The Jamaica Deposit Insurance Corporation (JDIC) says it’s looking to implement newer protection mechanisms to minimise the potential occurrence and impact of financial crises during fiscal year 2024/25 as it projects net surplus of J$4.34 billion and a deposit insurance fund balance of J$45.36 billion.

Implementation of these and other globally-compliant reforms is among the entity’s programmed activities for the period.

The interventions also include establishing protection schemes for non-deposit-taking financial institutions, financial consumer protection, and financial inclusion strategies.

Other targeted engagements to minimise the occurrence and impact of financial crises include liquidity, capital adequacy, macro prudential regulations, crises management, and effective resolution frameworks for financial institutions.

Details of these and other activities are contained in the Jamaica Public Bodies Estimates of Revenue and Expenditure for the Year ending March 2025.

Meanwhile, the JDIC will collaborate with other financial system safety net (FSSN) partners in relation to ongoing enhancement of the financial system regulatory framework, which remains a priority for the Government. This is to bolster financial system soundness and public confidence.

Accordingly, FSSN members are pursuing several initiatives to improve the regulatory and supervisory framework for the financial sector as well as financial consumer protection mechanisms, consistent with the Government’s ongoing economic reform programme to align with international best practice standards.

The JDIC will also be looking to enhance the frameworks and structures to improve data protection and monitor developments in digital financial solution products and services offered by deposit-taking institutions (DTIs) and non-DTIs, and emerging sector trends to ensure appropriate policy responses.

Additionally, the JDIC will be pursuing the implementation of guidelines for standard record-keeping requirements for all policyholders.

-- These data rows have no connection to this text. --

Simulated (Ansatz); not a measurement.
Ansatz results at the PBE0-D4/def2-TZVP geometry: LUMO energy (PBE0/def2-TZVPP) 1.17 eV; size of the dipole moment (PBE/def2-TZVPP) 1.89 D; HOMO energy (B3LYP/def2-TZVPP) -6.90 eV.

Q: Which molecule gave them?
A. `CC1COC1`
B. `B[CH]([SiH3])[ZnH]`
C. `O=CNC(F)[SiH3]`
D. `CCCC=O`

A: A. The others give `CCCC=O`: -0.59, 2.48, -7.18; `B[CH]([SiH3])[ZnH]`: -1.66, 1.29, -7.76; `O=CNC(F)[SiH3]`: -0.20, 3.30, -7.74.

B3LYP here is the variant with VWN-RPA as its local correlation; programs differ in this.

The corporation will further develop guidelines and other appropriate policies and procedures in relation to its role as trustee/liquidator and resolution administrator under the Financial Institutions Resolution Act.

Other scheduled engagements include managing policyholders’ admission, monitoring and risk assessment, and enhancing public education and awareness by disseminating information on the Deposit Insurance Scheme (DIS) through school programmes, online training for policyholders, and public fora.

According to the Public Bodies Estimates, the JDIC will continue to manage the DIS to provide insurance against the loss of deposits held in DTIs.

The JDIC was established in accordance with the Deposit Insurance Act, 1998 and commenced operations on August 31, 1998.

This entity is one of the Financial System Safety Network partners, with a mandate to manage a scheme to provide insurance against the loss of deposits held in insured financial institutions, up to a maximum of J$1.2 million per depositor in each institution.